By Amy O’Connor
Closing is about making it easy for people to do what is in their best interest to do. Closing in its purest form is actually all about influencing and persuading others to do things that will improve their lives, and, in that vein, closing becomes something sales people do for buyers not to buyers.
Think about a time when you properly influenced someone to do what was in their best interest to do even if they were reluctant. Maybe you pushed someone to stop smoking or join a gym. Maybe you insisted that your kids eat their vegetables before having dessert. Perhaps you encouraged a friend to leave a dead end job or get out of an abusive relationship.
In those instances, why did you use your power to influence your friend or family member? Was it for selfish reasons or was it because you knew it was the right thing for them?
Understanding why and how you influence others will help you identify what type of sales closer you are.
The Three Types of Closers
1. The Yielder
When it comes to closing, the yielder avoids intrusion at all costs. The yielder is so afraid of being seen by the buyer as “pushy” or “aggressive” that they shy away from asking any closing questions at all. Yielders believe that it is best to leave the buyer alone to make their own decisions.
While yielders believe that they are doing buyers a favor by creating a low-pressure selling environment, the opposite is actually true. Yielding is form of selfishness. A yielding sales person helps no one.
2. The Influencer
Influencers understand that it is not only acceptable but often times necessary to nudge buyers in the right direction. An influencer’s main focus is to help the buyer achieve their mission, and they are more than okay with applying the appropriate amount of assertive behavior to do so.
Influencers help buyers easily do what is in their best interest to do. They ask closing questions early and often throughout the selling process.
3. The Manipulator
Manipulators will say and do anything to get a sale. They are not concerned with the truth or what is in the best interest of the buyer.
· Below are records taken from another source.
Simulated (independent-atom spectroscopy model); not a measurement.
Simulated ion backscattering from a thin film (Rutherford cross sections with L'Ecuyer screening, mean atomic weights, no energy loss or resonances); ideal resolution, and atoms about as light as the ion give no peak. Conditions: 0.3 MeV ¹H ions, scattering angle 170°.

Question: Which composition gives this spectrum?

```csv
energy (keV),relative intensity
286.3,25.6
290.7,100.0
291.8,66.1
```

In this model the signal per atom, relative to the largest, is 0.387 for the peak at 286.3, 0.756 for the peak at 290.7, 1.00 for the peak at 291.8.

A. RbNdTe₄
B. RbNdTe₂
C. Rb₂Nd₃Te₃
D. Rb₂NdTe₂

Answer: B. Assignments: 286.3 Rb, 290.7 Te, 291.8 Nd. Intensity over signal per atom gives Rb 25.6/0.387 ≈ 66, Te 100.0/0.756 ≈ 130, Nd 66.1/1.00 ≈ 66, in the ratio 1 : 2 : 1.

Manipulators focus on their commission instead of the customer’s mission, they display overly aggressive, self-centered behavior and they don’t mind tricking the buyer to make a decision that is not right for them. Manipulation in sales is unacceptable, and it gives this noble profession a bad rap.
So I must ask, what type of closer are you? What type of closer would you rather be? How are you going to get there?
What beliefs do you have that you need to challenge so you are the right type of closer for your buyer? Remember, the yielder helps no one and being a manipulator is unacceptable. Our goal in closing is to always properly influence and persuade so we can help others achieve their mission.